Very low denoising stats from DADA2 using Ion Torrent data


@Jen_S and I were able to successfully run vsearch for taxonomic classification in our pipeline aftering running DADA2-pyro option since we are using Ion Torrent data. When we examined the results using the taxa barplot, one of the regions looked decent (not great) and one barely classified anything. Since we are using mock samples, we are able to compare expected vs. our results. See below:

V2 region (green is unassigned)

V4 region (much lower percentage of unassigned but staph genus level taxa and hugely overrepresented)

This was concerning, so we worked backwards to see where the problem was. We had no issues importing the files as a qiime artifact and then cutadapt was performed for to remove adaptors and separate by V region.

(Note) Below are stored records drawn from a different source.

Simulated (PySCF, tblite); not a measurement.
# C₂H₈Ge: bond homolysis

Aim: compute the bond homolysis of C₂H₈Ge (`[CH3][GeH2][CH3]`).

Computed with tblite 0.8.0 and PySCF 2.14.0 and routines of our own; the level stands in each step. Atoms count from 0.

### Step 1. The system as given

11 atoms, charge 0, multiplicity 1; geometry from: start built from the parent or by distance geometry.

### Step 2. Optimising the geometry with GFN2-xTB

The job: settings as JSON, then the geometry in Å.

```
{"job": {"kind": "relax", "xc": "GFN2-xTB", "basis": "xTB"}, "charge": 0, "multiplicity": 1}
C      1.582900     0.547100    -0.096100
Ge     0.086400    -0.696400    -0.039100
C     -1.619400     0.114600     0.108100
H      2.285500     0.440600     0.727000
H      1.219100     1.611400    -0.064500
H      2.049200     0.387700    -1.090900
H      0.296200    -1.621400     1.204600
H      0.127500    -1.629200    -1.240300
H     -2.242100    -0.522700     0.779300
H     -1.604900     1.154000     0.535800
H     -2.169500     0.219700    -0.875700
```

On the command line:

We used DADA2_pyro and when we ran the denoising stats, we realized this is where our problem lied. For the V2 region (many unclassified taxa). Less than 1% of input passed filter. See example below (this is for only 2 samples from 1 run but other runs for v2 looked similar):

Our better performing region still only had about a 20-30% pass rate (see below):

Comparing this to the results from the Parkinson’s tutorial, it is clear why we have such discrepancy with our taxonomic classification.

We also compared the results from using qiime dada2 denoise-pyro and qiime dada2 denoise-single just out of curiosity and the denosing stats were the same.

Below is our dada2 script-

qiime dada2 denoise-pyro
–p-trim-left 15
–p-trunc-len 250
–i-demultiplexed-seqs ./v2f/run01_v2f_trimmed.qza
–o-table ./v2f/dada2_pyro/dada2_pyro_run01_v2f_table.qza
–o-representative-sequences ./v2f/dada2_pyro/dada2_pyro_run01_v2f_rep_seq.qza
–o-denoising-stats ./v2f/dada2_pyro/dada2_pyro_run01_v2f_stats.qza

Do you have any suggestions of changes we can make to improve what passes through the filter?

For our V2 region since the input passing is so low and we would have to improve it by >95% to match with the Parkinson’s denoising stats, can we trust the data from this region?

Thank you!

Hello Katherine,

Good detective work! :female_detective: I concur with your conclusions. There has got to be a way to get more reads pass the filter.

Dada2 trims reads based on the trim-* and trunc-* settings, then by expected error rate. So by trimming off additional low quality bases, or by reducing your expected error rate, you should keep more reads.

Because the regions are different lengths and have different quality, you might want to trim at different levels for different each of them. How do the quality score plots look for each of your regions?